Anchors

In this chapter, you'll be learning about qualifying a pattern. Instead of matching anywhere in the input string, restrictions can be specified. For now, you'll see the ones that are already part of regexp features. In later chapters, you'll learn how to define custom rules.

These restrictions are made possible by assigning special meaning to certain characters and escape sequences. The characters with special meaning are known as metacharacters in regexp parlance. In case you need to match those characters literally, you need to escape them with a \ character (discussed in the Escaping metacharacters chapter).

String anchors

This restriction is about qualifying a regexp to match only at the start or end of an input string. These provide functionality similar to the string methods startsWith() and endsWith(). First up, the ^ metacharacter which restricts the matching to the start of string.

// ^ is placed as a prefix to the search term
> /^cat/.test('cater')
< true
> /^cat/.test('concatenation')
< false

> /^hi/.test('hi hello\ntop spot')
< true
> /^top/.test('hi hello\ntop spot')
< false

To restrict the matching to the end of string, the $ metacharacter is used.

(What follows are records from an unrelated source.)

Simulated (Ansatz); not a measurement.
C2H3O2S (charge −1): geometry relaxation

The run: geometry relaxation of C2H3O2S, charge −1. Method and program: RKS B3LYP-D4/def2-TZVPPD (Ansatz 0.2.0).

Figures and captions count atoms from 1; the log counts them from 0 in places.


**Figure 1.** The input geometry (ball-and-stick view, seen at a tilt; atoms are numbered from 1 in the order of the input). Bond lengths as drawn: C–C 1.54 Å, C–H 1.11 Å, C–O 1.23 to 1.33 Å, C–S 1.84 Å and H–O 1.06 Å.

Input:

// $ is placed as a suffix to the search term
> /are$/.test('spare')
< true
> /are$/.test('nearest')
< false

> let words = ['surrender', 'unicorn', 'newer', 'door', 'empty', 'eel', 'pest']
> words.filter(w => /er$/.test(w))
< ['surrender', 'newer']
> words.filter(w => /t$/.test(w))
< ['pest']

Combining both the start and end string anchors, you can restrict the matching to the whole string. The effect is similar to comparing strings using the == operator.

> /^cat$/.test('cat')
< true
> /^cat$/.test('cater')
< false

You can emulate string concatenation operations by using the anchors by themselves as a pattern.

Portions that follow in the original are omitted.